Given an MWP dataset, we process the training data in batches. Before feeding the data into the model, we perform essential preprocessing steps. These include tokenization, which divides the problem text into smaller semantic units, and word embedding, which generates high-quality word vectors for better model understanding. Each batch $D={\left\{P_i\right\}}_{i=1}^B$ contains B samples. For the problem text $P_i={\left\{x_j\right\}}_{j=1}^n$, each token $x_j$ is initially embedded into its corresponding word embedding. As shown in Figure 2, we feed the sequence of word embeddings into the encoder to obtain the sequence of hidden states. To effectively capture the key information of the input sequence for decoding, the final hidden state $h_i$ is selected as the feature representation of the input problem $P_i$. By applying the aforementioned procedure to the input problems within a single batch, we obtain a set of original MWP features $H={\left\{h_i\right\}}_{i=1}^B$.

To simulate a range of potential perturbations and variations for enhancing the model’s stability in the face of such disturbances while simultaneously avoiding the introduction of overly drastic changes, we engage in retrieval augmentation within the latent space. For each MWP feature $h_i$, we perform a retrieval augmentation process with a set of candidate MWP features $H_c={\left\{h_c\right\}}_{c=1}^n$, to construct an augmented problem feature $h_i^{\prime }$. The candidate set $H_c$ can consist of data within the current batch, data across the current and all previous batches, the entire dataset, or a collection that continually incorporates newly generated augmented data throughout the training process. In this work, we use the data within the current batch as the candidate set $H_c$. As shown in Equation (2), for each MWP feature $h_i$, we adopt the cosine similarity measurement to compute its similarity with other MWP features within the candidate set $H_c$ one by one, thereby obtaining C similarity values. This similarity measure calculates the cosine of the angle between two vectors, allowing us to effectively identify and retrieve features that are semantically related to the current feature $h_i$. Subsequently, we sort these values in descending order and retrieve the MWP feature $h_s$, which has the highest similarity to the current feature $h_i$, as the similar MWP feature.

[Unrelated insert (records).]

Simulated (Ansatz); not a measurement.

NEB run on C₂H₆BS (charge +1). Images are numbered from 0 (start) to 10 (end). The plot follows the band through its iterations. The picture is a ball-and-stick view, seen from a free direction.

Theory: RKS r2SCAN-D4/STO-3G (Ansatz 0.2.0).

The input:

$$\begin{array}{cc}\hfill & \underset{j\in \{1,\dots ,n\},j\ne i}{min}\left(1-{\displaystyle \frac{h_i·h_j}{\left|h_i\right|\left|h_j\right|}}\right)\hfill \\ \hfill & \mathrm{subject}\mathrm{to}j\in \{1,\dots ,n\},j\ne i,\hfill \end{array}$$

(2)

where ${\displaystyle \frac{h_i·h_j}{\left|h_i\right|\left|h_j\right|}}$ denotes the calculation of the cosine similarity between two vectors. The optimization problem aims to minimize the cosine distance between a given vector $h_i$ and another vector $h_j$ selected from the candidate set $H_c$. The goal is to find the vector $h_j$ that yields the smallest distance value, indicating the highest similarity to $h_i$. The constraint $j\in \{1,\dots ,n\},j\ne i$ ensures that $h_j$ is chosen from the candidate set $H_c$ indexed from 1 to n, excluding the vector $h_i$ itself, as comparing a vector to itself would trivially result in zero distance.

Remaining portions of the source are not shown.